In a word, I had the humble purpose of not being a maniac, but especially of not being a monomaniac; and above all, of not being a monomaniac about a notion merely because it was my own. The notion was normal enough, and quite consistent with the Faith; indeed, it was already a part of it. But only as a part of it could it have remained normal. And I believe this to be true of practically all the notions of which my ablest contemporaries have made new philosophies; many of them normal enough at the start. I have therefore come to the conclusion that there is a complete contemporary fallacy about the liberty of individual ideas; that such flowers grow best in a garden, and even grow biggest in a garden; and that in the wilderness they wither and die.

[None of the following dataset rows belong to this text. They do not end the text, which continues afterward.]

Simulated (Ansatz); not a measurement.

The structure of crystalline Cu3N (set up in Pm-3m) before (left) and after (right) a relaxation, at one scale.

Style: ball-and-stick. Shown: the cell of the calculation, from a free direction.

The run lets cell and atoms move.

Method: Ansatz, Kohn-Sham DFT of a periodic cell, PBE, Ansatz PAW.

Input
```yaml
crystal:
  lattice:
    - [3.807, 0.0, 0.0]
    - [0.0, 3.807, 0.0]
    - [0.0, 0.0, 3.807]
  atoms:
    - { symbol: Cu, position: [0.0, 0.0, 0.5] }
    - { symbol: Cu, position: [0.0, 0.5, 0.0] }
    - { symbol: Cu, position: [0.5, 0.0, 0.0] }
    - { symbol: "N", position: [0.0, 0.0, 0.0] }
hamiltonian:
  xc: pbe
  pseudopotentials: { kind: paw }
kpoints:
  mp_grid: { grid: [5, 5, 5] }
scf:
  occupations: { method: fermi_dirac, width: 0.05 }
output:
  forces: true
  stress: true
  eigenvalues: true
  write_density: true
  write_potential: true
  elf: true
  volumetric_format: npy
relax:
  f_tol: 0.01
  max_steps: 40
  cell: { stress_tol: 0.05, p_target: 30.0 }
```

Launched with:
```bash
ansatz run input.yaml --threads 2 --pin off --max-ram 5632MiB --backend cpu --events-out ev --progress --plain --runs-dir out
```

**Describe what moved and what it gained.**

Here again, I am well aware that somebody will ask the natural and normally reasonable question: "Do you really mean that a man cannot object to people being asked to eat grass, unless he accepts your particular creed?" To which I will only answer for the moment, "Yes; I do mean that; but not exactly as you mean it." I will only add here, in passing, that what really revolts me and everybody else about that famous taunt of the tyrant is that it conveys some suggestion of treating men like beasts. I will also add that it would not remove my objection, even if the beasts had enough grass, or if the botanists had proved that grass is the most nutritious diet.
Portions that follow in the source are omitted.